In view of these considerations, my only wonder is that these 120 root-words do not present better evidence of conceptual thought. I have already given my reasons for refusing to suppose that we have here to do with the “original” framers of spoken language; and looking to the comparatively high level of culture which the people in question must have reached, it seems remarkable that the root-words of their language should only in so few instances have risen above the level of pre-conceptual utterance.[194] This, however, only shows how comparatively small a part self-conscious reflection need play in the practical life of uncultured man: it does not show that the people in question were remarkably deficient in this distinctively human faculty. Archdeacon Farrar tells us that he has observed the whole conversational vocabulary of certain English labourers not to exceed a hundred words, and probably further observation would have shown that the great majority of these were employed without conceptual significance. Therefore, if these labourers had had to coin their own words, it is probable that, without exception, their language would have been destitute of any terms betokening more than a pre-conceptual order of ideation. Nevertheless, these men must have been capable, in however undeveloped a degree, of truly conceptual ideation: and this proves how unsafe it would be to argue from the absence of distinctively conceptual terms to the poverty of conceptual faculty among any people whose root-words may have come down to us—although, no doubt, in such a case we appear to be getting within a comparatively short distance of the origin of this faculty.
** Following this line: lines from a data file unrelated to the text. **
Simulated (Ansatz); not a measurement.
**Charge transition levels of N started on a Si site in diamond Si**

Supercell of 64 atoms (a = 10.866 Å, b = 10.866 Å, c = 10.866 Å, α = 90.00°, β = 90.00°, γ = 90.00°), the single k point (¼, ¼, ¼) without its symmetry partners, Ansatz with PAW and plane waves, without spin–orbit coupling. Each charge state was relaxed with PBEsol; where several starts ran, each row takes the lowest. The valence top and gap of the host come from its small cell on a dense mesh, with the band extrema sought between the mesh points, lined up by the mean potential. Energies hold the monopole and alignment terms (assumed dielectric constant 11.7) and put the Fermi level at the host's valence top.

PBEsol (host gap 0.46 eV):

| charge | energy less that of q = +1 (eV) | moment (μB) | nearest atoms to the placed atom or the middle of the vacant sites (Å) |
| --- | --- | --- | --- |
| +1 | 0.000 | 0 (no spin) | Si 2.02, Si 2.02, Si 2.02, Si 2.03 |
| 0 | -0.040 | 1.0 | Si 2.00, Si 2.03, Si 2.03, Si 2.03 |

The point, however, now is that really aboriginal, and therefore purely denotative names, must certainly have been “generic” as well as “particular”: they must have been the names of recepts as well as of percepts, of actions as well as of objects and qualities. Moreover, it is equally certain that among this aboriginal assemblage of denotative names as particular and generic, only those belonging to the latter class could have stood much chance of surviving as roots. In other words, no aboriginal name could have survived as a root until it had acquired some greater or less degree of receptual and, therefore, of connotative value. Hence the fact that the ultimate result of the philological analysis of any language is that of reducing the language to a certain small number of roots, and the fact that all these roots are expressive of general and generic ideas,—these facts in themselves yield no support whatever to the doctrine, either that these roots were themselves the aboriginal elements of language, or, a fortiori, that the aboriginal elements of language were expressive of general ideas.[195]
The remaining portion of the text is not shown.